Here there is similar wording https://www.ftc.gov/sites/default/f...july_-_december_1978pages_171-273.pdf#page=26 Page 52 into 53
Here is a link to the exact quote. It is an opinion only from 2014 and not part of the original 1977 decision. https://www.ftc.gov/policy/public-comments/2014/09/19/comment-00011
Not true it's on page 53 on the link I previously posted (#581), the wording is slightly different but it was the commissions finding which is the important part and here is the text screen capped from the FTC document.
It is more than slightly different. The original 1977 ruling did not use the same language as what was quoted here on CT. If you read my link, you will see that the quote is exact as what was posted. It is from the 2014 opinion piece not the 1977 ruling.
Yes, that's one place it can be found. But it is not part of the opinion written by Armen Vartian, it is a direct quote that Vartian referenced and taken from FTC doucuments, which are referenced by both he and I. What's more, and as I said, I have to believe that Daniel is well aware of that ruling and that is sets a specific precedent for what he does. Why ? Look here - https://www.ftc.gov/policy/public-comments/initiative-577 - at comments 1 & 2. Kind of hard to imagine how Daniel could not be aware given that.
Comment 1 seems to pretty much say it all. Kinda sounds definitive enough for my non professional opinion.
I may be missing something here but it looks to me as if Daniel is responding with a comment just like the lawyer did to a request for comments on the HPA from the FTC.
Your ignorance regarding bank notes is showing. Instead of trying to be "cute" why don't you offer some counter arguments that actually have substance?
Funny, that's not the impression I was getting. Besides, aren't the courts (specifically the HPA where litigation is encouraged and legally authorized in such cases) specifically designed to get folks to "see the light"? Given your legalese I would expect that you'd feel comfortable putting this subject to bed from a "legal" standpoint? But..........as is typical, folks with really hard stances against the Moonlight Mint, and who say "But this will ruin the Hobby!" just sit back and say "Not me! I'm just expressing my opinions." There's always someone out there willing to express how deeply they feel that this is an illegal activity and bodes ill for the coin collecting community and how somebody I going to make a grave purchasing error at some point in time, yet not one of you will actually step up to the plate and do something!

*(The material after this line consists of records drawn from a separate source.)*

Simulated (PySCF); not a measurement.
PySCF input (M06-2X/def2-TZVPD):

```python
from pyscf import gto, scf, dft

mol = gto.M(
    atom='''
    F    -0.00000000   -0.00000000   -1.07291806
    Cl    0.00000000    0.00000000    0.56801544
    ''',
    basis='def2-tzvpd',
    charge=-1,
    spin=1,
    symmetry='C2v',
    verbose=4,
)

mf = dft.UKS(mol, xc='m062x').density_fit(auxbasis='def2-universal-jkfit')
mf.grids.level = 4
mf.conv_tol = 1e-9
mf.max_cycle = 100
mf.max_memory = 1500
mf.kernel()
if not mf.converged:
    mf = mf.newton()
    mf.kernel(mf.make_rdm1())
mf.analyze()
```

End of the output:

I think you misinterpreted what I wrote. Here is a clarification: A) About 20% of my total activity is producing fantasy-date over-struck coins. These are struck over genuine coins of the same denomination and usually the same design. B) About 35% of my activity is producing coin club medals and other commissioned works. C) About 45% of my activity is producing tokens and medals of my own conception and design. For (B) and (C) I use virgin blanks because these pieces do not have the appearance of any actual US coins. For (A) I only use genuine coins.